Hobnobbing with world-class scientists is bound to have a lasting effect on a person. For Haldor Topsøe, chairman of the Denmark-based catalysis and technology company that bears his name, studying, working, and enjoying personal friendships with some of the greatest figures of 20th-century science led to a lifetime appreciation and commitment to uncovering new scientific knowledge.

As a student of Niels Bohr at the Nobel Laureate's institute at the University of Copenhagen in the 1930s, Topsøe was surrounded by scientists whose primary focus was atomic physics. "Of course, I followed that field closely, but my main interest was experimental solid-state physics, especially surface phenomena," Topsøe says. "I wanted to understand the basis of chemical reactions on surfaces," which is the essence of heterogeneous catalysis.
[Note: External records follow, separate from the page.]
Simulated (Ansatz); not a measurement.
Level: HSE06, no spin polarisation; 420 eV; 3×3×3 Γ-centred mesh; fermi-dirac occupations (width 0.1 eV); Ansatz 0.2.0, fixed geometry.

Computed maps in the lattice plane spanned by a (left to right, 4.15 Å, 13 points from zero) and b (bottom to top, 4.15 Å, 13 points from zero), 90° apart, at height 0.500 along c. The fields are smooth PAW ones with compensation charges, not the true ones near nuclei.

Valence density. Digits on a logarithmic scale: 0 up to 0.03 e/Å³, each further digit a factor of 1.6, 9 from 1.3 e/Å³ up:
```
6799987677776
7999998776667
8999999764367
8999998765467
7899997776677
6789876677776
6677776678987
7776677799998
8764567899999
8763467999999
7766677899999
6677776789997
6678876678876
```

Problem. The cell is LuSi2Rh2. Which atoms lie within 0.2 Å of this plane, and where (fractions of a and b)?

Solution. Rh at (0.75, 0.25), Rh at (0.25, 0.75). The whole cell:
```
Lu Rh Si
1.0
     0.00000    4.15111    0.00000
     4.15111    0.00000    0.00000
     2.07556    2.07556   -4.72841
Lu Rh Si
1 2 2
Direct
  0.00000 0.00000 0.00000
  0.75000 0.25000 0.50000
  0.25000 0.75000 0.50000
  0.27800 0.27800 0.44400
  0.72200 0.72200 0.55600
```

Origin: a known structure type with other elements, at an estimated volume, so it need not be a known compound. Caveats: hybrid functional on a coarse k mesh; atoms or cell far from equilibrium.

Like Topsøe, some of the other scientists and students at the Bohr Institute at that time also were interested in the chemical side of physics, he recalls. "There were people studying theoretical chemistry and some who were involved with applying the latest tools in experimental physics to chemistry," he notes. Regardless of each person's specific technical interests, according to Topsøe, the time and place was just right for forming work and social relationships with brilliant people who enjoyed discussing science and exchanging ideas.

"There were dozens of luminaries coming and going in those days at Bohr's institute," Topsøe says, "and I enjoyed getting to know many of them." In addition to developing friendly family ties with the Bohrs, Topsøe and his family befriended physics Nobel Laureates Pyotr L. Kapitsa (1978), Sir John D. Cockcroft (1951), and others.

Also at that time, Topsøe became close friends with George de Hevesy, who would later be honored with the 1943 Nobel Prize in Chemistry for pioneering isotope-labeling methods. Another chemistry great with whom Topsøe developed a friendly relationship was Johannes N. Brønsted, who, as Topsøe puts it, "was just next door" at the university's chemistry institute.

Rubbing elbows with some of the greatest thinkers of the day certainly entitles Topsøe to bragging rights, but he doesn't claim them. Rather, he's quick to dispel the notion that his relationships with so many leading scientists place him in their ranks. "They were much more clever than I was," Topsøe humbly insists. "We lived in a small corner of the world," he goes on. "And at that time, working in science in Copenhagen meant that you got to know everyone in your sphere of activity."

After graduating from university in 1936, Topsøe took a position with the Danish chemical company Aarhus Oliefabrik, where he conducted fundamental and applied investigations in support of some of the catalytic processes carried out by the company. By 1940, war was raging in Europe, and Denmark was under German occupation. At that time Topsøe and a small group of friends set up laboratories at the Technical University near Copenhagen and established a small company doing work in Denmark and Sweden. The small private firm developed know-how in industrial catalytic processes such as hydrogenation, dehydrogenation, alkylation, and preparation of sulfuric acid.

"We started out with just four or five people who were interested in science at the interface of chemistry and physics," Topsøe says. "We hoped to be able to earn a living doing fundamental catalysis work."

Eventually, the group built up a business and repertoire of services that included the manufacture and sale of catalysts, development of catalytic processes, and design and development of catalytic chemical reactors and related hardware. Today, the company employs more than 1,500 people worldwide with headquarters near Copenhagen and centers of operation in India, China, Japan, Russia, and the U.S.

At a catalysis conference in Philadelphia last summer, Topsøe, who had just turned 92 and still stood a head taller than most of the attendees, delivered impromptu remarks to a few hundred dinner guests. "Isn't it fantastic that we can hold such a meeting-with people coming from academia and industry to exchange views openly and frankly?" he observed. "It's our joint interest in catalysis and discovery that carries all of us forward.

"Some of us hope for new business opportunities in science, while others are satisfied to create new knowledge," Topsøe remarked. Proceed with caution, he warned. "If in your science you only look for business, then you risk finding neither knowledge nor business."

Catalysis practitioners around the globe say that, for decades, Topsøe has followed his own advice. "Haldor Topsøe has supreme insight and interest in the basic science of chemical transformations and an outstanding eye for using those qualities to solve important problems," says Jens K. Nørskov, a physics professor at the Technical University of Denmark, Lyngby.

Other scientists are equally enthusiastic in proclaiming their admiration of the veteran catalysis leader. University of California, Berkeley, chemical engineering professor Enrique Iglesia remarks that "among management fads and fleeting business models, Dr. Topsøe's accomplishments continue to provide clear evidence that charismatic leadership can steward knowledge and scientific rigor into a resounding and robust business success."